Mirroring data to a cloud data warehouse
Mirror tasks enable you to query data stored in your Qlik Open Lakehouse from Snowflake. Data is reflected in Snowflake without duplication. Mirrored tables ensure storage and engineering costs are minimal, and maintains a single source of truth.
After onboarding your data to a Qlik Open Lakehouse, you can mirror your data to Snowflake using mirror tables. Data in Iceberg can be queried using a query engine that natively supports Iceberg, such as Amazon Athena. However, mirror tables are ideal when you want to implement the open Iceberg lakehouse architecture but continue to use Snowflake as your query engine. The Mirror data task automates the process of making Iceberg tables accessible in Snowflake by declaring them as external tables. Snowflake refers to the Iceberg table as an external table because it does not manage the table, it only reads from it. External tables allows you to query your Iceberg data in Snowflake without migrating data or the management of your tables into Snowflake.
To mirror data, you create an external volume in Snowflake that points to the S3 bucket where the Iceberg tables are located and updated by the storage task. You then create a Snowflake catalog integration that points to the data catalog used by your Qlik Open Lakehouse project, for example, AWS Glue Data Catalog.

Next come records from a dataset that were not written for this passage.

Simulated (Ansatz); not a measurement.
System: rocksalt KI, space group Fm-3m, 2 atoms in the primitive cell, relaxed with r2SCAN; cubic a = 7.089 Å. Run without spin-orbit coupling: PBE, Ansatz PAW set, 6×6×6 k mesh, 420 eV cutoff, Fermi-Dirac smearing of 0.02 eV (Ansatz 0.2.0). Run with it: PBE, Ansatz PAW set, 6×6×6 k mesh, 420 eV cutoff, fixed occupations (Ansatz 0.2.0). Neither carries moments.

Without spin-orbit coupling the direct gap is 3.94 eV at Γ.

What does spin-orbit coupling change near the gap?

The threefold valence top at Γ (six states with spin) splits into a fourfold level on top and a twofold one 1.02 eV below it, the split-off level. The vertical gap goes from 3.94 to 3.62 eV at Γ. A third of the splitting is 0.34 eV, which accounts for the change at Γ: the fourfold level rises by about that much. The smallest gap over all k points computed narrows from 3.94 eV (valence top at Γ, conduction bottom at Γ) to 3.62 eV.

The mirror task executes the necessary DDL statements to create the external tables in Snowflake. The table (schema) is displayed in Snowflake, along with the changes and history tables, but if you look at the table definition, it displays as a view created on top of the external table. Snowflake users can query the views as if the data is stored in their Snowflake environment. Mirrored data offers high performance, as Qlik continues to manage and optimize the data.
Refresh mechanism
Snowflake points to the metadata that reflects the latest snapshot of the available data within Iceberg. There are two ways to refresh the metadata:
-
Qlik-managed: This option requires an active Snowflake warehouse, and includes monitoring and data preview. Select this option when you want to create downstream transformations, and monitor and schedule the task. Qlik owns the metadata refresh operation, so you can configure this manually, for example, to run every 30 minutes. This option is particularly relevant for multi-table transformations, as the metadata for all tables updates simultaneously. While you may lose some of the real-time gain that the Snowflake-managed refresh offers, you maintain consistency between tables. For multi-table transformations, you can trigger the refresh as often as needed. Qlik recommends that you set event-based triggering on downstream transformation tasks that follow the scheduled mirror task.
-
Snowflake-managed: A serverless operation that leverages Snowpipe infrastructure without requiring or activating a compute warehouse. This option is recommended when you do not require downstream transformations. The refresh interval is configured when you create the Snowflake catalog integration. To monitor the status of the automatic refresh, query the SYSTEM$AUTO_REFRESH_STATUS in Snowflake. Qlik loses ownership of the process and is unable to monitor tasks of this type.
Each mirror task within a project can be configured with its own refresh mechanism: if you create two mirror tasks, one can use the Qlik-managed refresh, and the other can use the Snowflake-managed refresh.
Schema evolution
If you manually add or remove columns or tables from the storage task, or indirectly from the landing task, changes are automatically reflected in the mirror task design. You must prepare the task to apply the changes to the mirrored table. If schema evolution is enabled in the mirror and storage tasks settings, any schema changes that are automatically detected in the storage task are applied to the mirror tables.
Prerequisites
A Mirror data task can only be added after a storage task has been created in a Qlik Open Lakehouse project. A storage task can have multiple Mirror data tasks. A mirror data task can only be associated with one storage task.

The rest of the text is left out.